1) I think it's everyone's right to choose to stay closeted. While I think it's a suboptimal choice, I fully support the right of every human being to make choices I find to be suboptimal, given that I really don't have any faith in my own omniscience.

2) I think that if you're an adult, and you say you have no choice in the matter, and you *have* to stay in the closet, I'm not going to take you seriously unless someone has a gun to your head or has you locked in the cellar or something. It may be a difficult choice, but you're making a choice. Again, the fact that I don't like your choice shouldn't give you the impression I think you're bad/wrong/evil if you make that choice.

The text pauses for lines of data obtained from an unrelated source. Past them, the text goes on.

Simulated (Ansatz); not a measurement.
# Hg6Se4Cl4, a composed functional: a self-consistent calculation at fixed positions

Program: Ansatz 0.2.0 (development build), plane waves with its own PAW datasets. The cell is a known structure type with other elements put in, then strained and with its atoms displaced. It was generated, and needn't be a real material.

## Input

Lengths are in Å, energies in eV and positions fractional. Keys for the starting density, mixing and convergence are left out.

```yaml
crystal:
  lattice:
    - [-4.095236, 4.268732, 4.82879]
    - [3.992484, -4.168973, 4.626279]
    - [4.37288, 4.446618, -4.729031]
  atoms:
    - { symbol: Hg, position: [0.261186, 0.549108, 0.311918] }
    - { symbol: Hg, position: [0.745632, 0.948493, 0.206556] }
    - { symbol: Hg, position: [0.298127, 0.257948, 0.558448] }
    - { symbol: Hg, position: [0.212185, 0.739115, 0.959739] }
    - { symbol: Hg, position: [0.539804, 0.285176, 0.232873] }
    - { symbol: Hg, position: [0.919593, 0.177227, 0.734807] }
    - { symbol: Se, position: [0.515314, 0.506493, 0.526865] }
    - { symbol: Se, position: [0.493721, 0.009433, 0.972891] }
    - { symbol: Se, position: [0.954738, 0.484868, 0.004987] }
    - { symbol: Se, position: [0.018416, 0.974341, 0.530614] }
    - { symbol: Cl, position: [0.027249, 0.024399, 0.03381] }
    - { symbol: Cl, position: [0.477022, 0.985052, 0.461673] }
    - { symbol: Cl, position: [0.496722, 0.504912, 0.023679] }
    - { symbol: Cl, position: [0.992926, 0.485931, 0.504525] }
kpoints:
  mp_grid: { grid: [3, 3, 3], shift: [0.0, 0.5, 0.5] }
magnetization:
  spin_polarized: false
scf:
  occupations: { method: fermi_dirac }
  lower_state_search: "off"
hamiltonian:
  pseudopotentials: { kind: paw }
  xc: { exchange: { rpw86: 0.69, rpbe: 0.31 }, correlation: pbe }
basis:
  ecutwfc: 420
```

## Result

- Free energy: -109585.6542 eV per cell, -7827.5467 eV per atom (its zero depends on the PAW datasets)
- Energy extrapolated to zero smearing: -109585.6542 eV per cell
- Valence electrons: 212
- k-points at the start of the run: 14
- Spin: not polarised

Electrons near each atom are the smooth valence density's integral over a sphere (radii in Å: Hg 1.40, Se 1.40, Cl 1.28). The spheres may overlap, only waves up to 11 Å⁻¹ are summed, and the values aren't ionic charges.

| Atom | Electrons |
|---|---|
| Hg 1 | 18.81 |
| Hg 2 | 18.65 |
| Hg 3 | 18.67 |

3) I think that if you're out to select people and not to others, [edit: and you think that no one will find out about it,] you're deluding yourself about the reliability of your closet.

4) I do not consent to helping people maintain their closets. This is not to say that I will go spouting off to everyone I know that you're queer/poly/whatever. If someone asks me if you're queer/poly/whatever, I'm likely to ask them why they're not asking you instead of me. However, if we're partners, I'm not gonna pretend I'm your pal if we're really licking each other's cunts. If we're seen in a gay bar, I'm not gonna pretend you're my straight friend along for the ride. If someone tells me something that makes it obvious they know you're queer, I'm not going to correct them to "cover" for you. I'm not going to enter into a don't-ask-don't-tell relationship. And so on.

5) If you say to me that you will lose your job if you come out, my response is likely to be, "Okay, then don't come out, but I want to let you and others know that many of us are out and still manage to put food on the table." This is not in any way intended to shame you -- it's intended to offer options to others who may be reading, and to perhaps let you know that your option field is broader than you may think it is. If you still choose to be in the closet, fine. If you still insist it's not a choice but an imperative, see #2.

6) I'm not sure why it annoys me so much when people say things like "Well, you're lucky you can be out of the closet -- I don't have choices like you have." But it *utterly*. *Annoys*. *Me*. I did not fall into outness because the luck fairy came and bonked me on the head with his magick wand and made my life consequence-free. I grew up in Navy towns. I lived in a conservative shit-kicker town with my wife. I worked for military contractors and other corporate weenies. I chose to be out, *knowing* I could get fired or even killed. If you don't want to do that, you don't have to, and that's entirely fine with me. But you insult me when you say it's just because I live in some magical world where being out is completely consequence-free.

Being out is both a personal and a political act for me. It costs me something. I don't expect everyone else to make the same choices I make, but dammit, I made the choice, and if you want to, you can, too.

Okay, rant over for now. Moving on.

Date: 2006-12-05 07:01 pm (UTC)
From: [identity profile] thekumquat.livejournal.com
Thank you for writing this; it's very useful for me as I'm trying to reconcile a bunch of my male college friends, all of whom it transpires are bi/gay, but none of whom are out to more than one of the others apart from me...

I'm so tempted to just send a mass email that says "We're all queer, get over it", but instead I'm just getting them together and trying not to let them off the subject. We shall see.

I'd only disagree with you on the reliability of closets - my experience is that they can be more reliable than I might want, in that coming out to someone in a new job more likely than not doesn't mean I don't have to repeat myself a dozen times to the rest of my colleagues. Similar situations with new friends. Although the one of the lads referred to above who managed to attend my commitment ceremony, watch me snogging the best man, drink for 8 hours with 80 bisexuals, and knew I was the webmaster for a bi newspaper, but still didn't realise I was bi or poly, is just beyond help...

Date: 2006-12-05 07:28 pm (UTC)
From: [identity profile] serenejournal.livejournal.com
"Not everyone automatically knows I'm queer" has nothing to do with a closet. If you're telling people, even wishing they would know, you're not in the closet. Not everyone in the whole world knows I'm queer/poly/atheist, but I'm not closeted in any way. The closet is about keeping secrets.